The success of their work proved that despite having no sources stationed inside Germany, it was still possible to gain valuable insights about the state of affairs in that country.
A short time later, Olom was asked to work under Nelson Rockefeller to as an assistant setting up a division in Latin American Affairs. Congress wasn’t particularly interested in the focus of the work and closed the division within a year, but the time gave Olom a chance to go beyond analysis and get some experience in understanding foreign policy and operations.
When that folded he moved into the Field Intelligence division where he had a small staff responsible for gaining intelligence about the war in a variety of ways. When a group of American soldiers held by the Japanese was liberated the division sat down with them to reconstruct as much as possible details about Japan and what they could share, knowing that even the most mundane details could provide assistance.
Finally before the end of the war, Olom was transferred to the Voice of America, a multi-media international broadcasting service started in 1942 and run by the U.S. government. Olom’s job was to edit news copy before it was broadcast.
Broadcasting placed Olom on the opposite side of the mirror. While working for field intelligence he was scrutinizing broadcasts from other countries to discern information about them. When he started working for Voice of America he had to go through America’s own communications to make sure they weren’t communicating anything undesirable.

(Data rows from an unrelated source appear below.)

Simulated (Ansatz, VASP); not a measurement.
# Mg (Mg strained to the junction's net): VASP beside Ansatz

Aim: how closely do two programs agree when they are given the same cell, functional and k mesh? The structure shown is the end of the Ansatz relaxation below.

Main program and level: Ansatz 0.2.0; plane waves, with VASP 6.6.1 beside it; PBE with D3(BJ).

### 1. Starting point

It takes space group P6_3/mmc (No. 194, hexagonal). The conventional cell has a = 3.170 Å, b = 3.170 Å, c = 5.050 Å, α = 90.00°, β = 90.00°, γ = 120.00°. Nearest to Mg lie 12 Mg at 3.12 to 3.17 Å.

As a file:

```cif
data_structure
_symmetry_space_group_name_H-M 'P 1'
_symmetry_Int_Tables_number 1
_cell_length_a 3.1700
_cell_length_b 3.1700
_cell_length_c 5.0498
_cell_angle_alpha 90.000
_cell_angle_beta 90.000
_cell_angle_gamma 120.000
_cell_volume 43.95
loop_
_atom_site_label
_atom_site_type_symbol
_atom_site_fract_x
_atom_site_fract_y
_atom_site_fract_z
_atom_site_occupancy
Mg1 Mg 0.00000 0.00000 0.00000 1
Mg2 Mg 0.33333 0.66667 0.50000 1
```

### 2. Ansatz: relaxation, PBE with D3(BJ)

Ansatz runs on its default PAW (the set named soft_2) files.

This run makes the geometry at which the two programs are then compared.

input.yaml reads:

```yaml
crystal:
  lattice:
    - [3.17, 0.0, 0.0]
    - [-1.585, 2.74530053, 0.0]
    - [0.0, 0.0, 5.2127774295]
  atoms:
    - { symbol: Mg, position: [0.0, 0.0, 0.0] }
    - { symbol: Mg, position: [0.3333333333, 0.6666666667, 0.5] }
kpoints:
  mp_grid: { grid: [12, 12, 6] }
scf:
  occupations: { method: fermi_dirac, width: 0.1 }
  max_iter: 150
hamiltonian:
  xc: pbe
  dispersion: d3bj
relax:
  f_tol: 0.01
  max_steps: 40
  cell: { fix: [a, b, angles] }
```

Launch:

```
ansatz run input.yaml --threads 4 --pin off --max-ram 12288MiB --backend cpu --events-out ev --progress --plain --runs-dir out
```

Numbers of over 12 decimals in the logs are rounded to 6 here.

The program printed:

One of the most memorable parts of the job was working the overnight shift from midnight until four in the morning and legendary New York Yankees Baseball broadcaster Mel Allen would come in at midnight to do his Army news broadcasts. Allen would show up every night with his scripts and Olom would have to go over it for him, editing it for content, before it could be released. Of course, as they worked the conversation would inevitably turn to baseball and the Yankees.
“He was a hell of a nice guy,” Olom laughed. “It was just good to know this character.”
He also remembers an incident when he had to change someone’s copy because it reported that Stalin had called America an aggressor nation. Olom insisted to the writer that the copy had to be changed and a row started over that one word. Having taken international law, Olom objected to the word “aggressor” because he understood that it defined the U.S. as being in the position of a conquering nation, rather than defending other countries, an image contrary to U.S. policy.
While appearing to be a matter of semantics, Olom knew the one term could make a massive difference in the perception of the U.S. abroad. These subtleties are what define the work of propaganda and public diplomacy.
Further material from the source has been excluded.